When we were young, characters wandered the streets of Disneyland with the same happy, care-free abundance that rodents wandered the streets of London before it was learned that they spread the plague. True, the analogy suffers because we like Disneyland characters but dislike plague rats, but the point stands.
All of this changed when guests realized that characters would politely sign autographs for those who requested them. Today, characters are often mobbed to the point of inaccessibility by autograph seekers, and the line to wave a pen at Peter Pan might be an hour long (or half that if FASTPASS is available).
Not long ago at the park, we witnessed a scene that made us realize that the autograph situation had completely lost control:

Yes, you can believe your eyes: Ariel is asking Aurora for her autograph.
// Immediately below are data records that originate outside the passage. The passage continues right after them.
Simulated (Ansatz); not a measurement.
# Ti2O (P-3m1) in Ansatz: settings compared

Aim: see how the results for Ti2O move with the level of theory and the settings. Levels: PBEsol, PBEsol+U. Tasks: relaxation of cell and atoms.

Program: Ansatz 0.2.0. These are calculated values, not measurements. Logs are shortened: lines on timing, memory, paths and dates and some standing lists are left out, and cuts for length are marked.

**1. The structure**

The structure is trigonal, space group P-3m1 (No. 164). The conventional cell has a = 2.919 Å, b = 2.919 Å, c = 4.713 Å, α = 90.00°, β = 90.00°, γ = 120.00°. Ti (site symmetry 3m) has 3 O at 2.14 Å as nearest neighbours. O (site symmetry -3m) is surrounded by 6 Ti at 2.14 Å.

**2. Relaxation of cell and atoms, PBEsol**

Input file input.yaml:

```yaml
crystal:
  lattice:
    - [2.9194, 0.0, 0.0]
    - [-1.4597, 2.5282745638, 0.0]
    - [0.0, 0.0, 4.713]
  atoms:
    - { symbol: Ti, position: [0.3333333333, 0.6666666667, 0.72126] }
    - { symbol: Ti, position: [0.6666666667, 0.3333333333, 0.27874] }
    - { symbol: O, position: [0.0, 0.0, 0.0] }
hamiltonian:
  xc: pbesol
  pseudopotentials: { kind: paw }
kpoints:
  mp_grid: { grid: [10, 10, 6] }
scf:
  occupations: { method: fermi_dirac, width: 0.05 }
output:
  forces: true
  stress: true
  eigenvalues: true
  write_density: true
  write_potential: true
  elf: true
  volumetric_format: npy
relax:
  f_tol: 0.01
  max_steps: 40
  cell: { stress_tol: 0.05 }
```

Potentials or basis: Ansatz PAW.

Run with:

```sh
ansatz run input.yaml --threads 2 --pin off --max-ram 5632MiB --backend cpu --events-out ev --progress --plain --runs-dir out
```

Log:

Why, you ask, would a princess need another princess’ autograph? Particularly a princess who lives beneath the ocean and therefore can’t take an autograph book home without it becoming instantly waterlogged? And if this bizarre perturbation of roles is allowed, what next? Guests performing safety inspections? Shops staffed entirely by feral cats? Disneyland executives actually seen in the park? The mind boggles.
Please forward, Facebook, tweet, post, re-post, Instragram, Spotify, blog, pin, e-mail, link to, and share this photo as much as possible. We hope that, should it gain enough publicity, we will be able to get an official statement from Disney of their policy on character-to-character autographing interactions.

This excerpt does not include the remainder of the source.